Women wait in queues to cast their votes outside a polling station during the 2019 Indian general election. Image: Anuwar Hazarika/NTB.
Inequality in voting turnout across genders implies inequality in political representation. This represents a democratic problem as men and women have different political preferences, and as inequalities in political participation may reproduce other types of inequalities and create a mismatch between policies and actual social preferences. Simply put, when more diverse groups vote, the elected government is more likely to reflect the variety of needs and interests in society.
Employment, in particular for women, is thought to increase turnout and political participation more broadly by increasing incomes; changing power relations in the household; attitudes and identities; increasing access to networks; and make political interests more salient. On the other hand, employment is time-consuming and may therefore reduce participation. In a recent paper, we test how employment affects female political participation in India.
Studying the causal effect of women’s employment on women’s turnout is difficult. We cannot merely compare workers to non-workers as they may differ in a myriad of other ways that is difficult to control for. We identify the relationship by exploiting variation in the availability of jobs in the National Rural Employment Guarantee Scheme (NREGS). NREGS is the largest workfare program in the world, employing 40 to 50 million rural households every year. We focus on the largest state in India, Uttar Pradesh, with a population of more than 200 million people, where we have data from over 50,000 polling stations.
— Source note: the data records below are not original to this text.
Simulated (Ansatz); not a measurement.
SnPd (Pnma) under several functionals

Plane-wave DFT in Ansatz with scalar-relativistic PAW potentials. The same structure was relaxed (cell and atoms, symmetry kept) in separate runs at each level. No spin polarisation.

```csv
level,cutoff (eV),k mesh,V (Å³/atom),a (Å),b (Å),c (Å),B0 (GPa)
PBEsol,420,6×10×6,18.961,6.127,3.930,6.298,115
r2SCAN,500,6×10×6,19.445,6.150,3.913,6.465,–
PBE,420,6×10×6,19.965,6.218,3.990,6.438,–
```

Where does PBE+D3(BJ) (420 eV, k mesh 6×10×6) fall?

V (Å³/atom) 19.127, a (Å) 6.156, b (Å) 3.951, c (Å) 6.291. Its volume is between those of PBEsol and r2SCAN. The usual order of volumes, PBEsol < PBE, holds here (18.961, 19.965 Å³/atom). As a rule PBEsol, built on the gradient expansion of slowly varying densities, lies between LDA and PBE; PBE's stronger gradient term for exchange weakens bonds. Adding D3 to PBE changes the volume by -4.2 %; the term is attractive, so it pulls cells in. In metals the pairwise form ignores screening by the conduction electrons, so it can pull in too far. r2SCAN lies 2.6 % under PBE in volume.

The NREGS program provides more than just a salary. It offers women an opportunity to join a community, to build networks, and to engage in conversations about politics. The work is conducted in groups, often bringing together women from diverse backgrounds, castes, and neighborhoods, creating a space for dialogue and connection. This community-building aspect of the program may be crucial in sparking political discussions and improving political knowledge among women, which in turn may lead to higher voter turnout.
We find that the program increases female turnout, and we argue that the effect is caused by increased employment rather than other program-induced changes or omitted variables. While the NREGS work does offer an income, it is typically not substantial enough to be the primary motivator for increased political participation. In fact, the number of days worked in NREGS is capped, and individuals in the program work on average around 30 days per year. We also find larger effects in areas where the program has the largest effects on whether or not women are working, rather than in areas where it is more likely to only increase income. Furthermore, we find no effects on men, who are much more likely to work regardless of NREGS; no effects on party choice, which would be expected if the program increased turnout via pork barrel spending; and no effects on the local concentration of party vote shares, which would be expected if the effect was driven by block voting and mobilization of women voters.
We provide further support for our interpretation of the main result using data collected by Prillaman in the neighboring state of Madhya Pradesh. Standing on Prillman’s shoulders, we show that NREGS employment leads to a larger number of friends in the village, a larger number of people whom women discuss politics with, and to greater political knowledge. Interestingly, we find no effects on bargaining power within the household. We also show that NREGS increases meeting attendance and non-electoral political participation more broadly. In combination with the evidence against block voting, these findings are therefore most consistent with increases in autonomous political participation, rather than elite-induced or mobilized participation. This is important, as autonomous political participation has the potential for furthering women’s agency and making the preferences of the electorate more aligned with those of the population.
Our paper contributes to the small but growing literature on the causal effects of employment on turnout. Previous literature has mostly used trends in the general employment to identify effects and the results are overwhelmingly from developed countries. We specifically contribute by estimating the effects of an actual policy. In the only study with a design to identify causal effects outside of Europe or the US, Aalen et al. (forthcoming in the JOP as well) find that factory employment in autocratic Ethiopia has no effect on turnout intentions but that it lowers participation in community meetings. Aalen et al. argue that their negative finding is due to the extremely poor working conditions in their setting. Our paper contributes to the understanding of scope conditions, in particular considering that we find positive effects of employment in a relatively poor country with low gender equality in general. One possible interpretation is therefore that the work environment has to be minimally hospitable for any positive effect on turnout to materialize. Finally, we are able to study turnout over a relatively long time period, which is important as the effects of employment have previously been found to be temporary.
This blog piece is based on the forthcoming Journal of Politics article “Female employment and voter turnout – Evidence from India” by Anders Kjelsrud and Andreas Kotsadam.
The empirical analysis has been successfully replicated by the JOP and the replication files are available in the JOP Dataverse.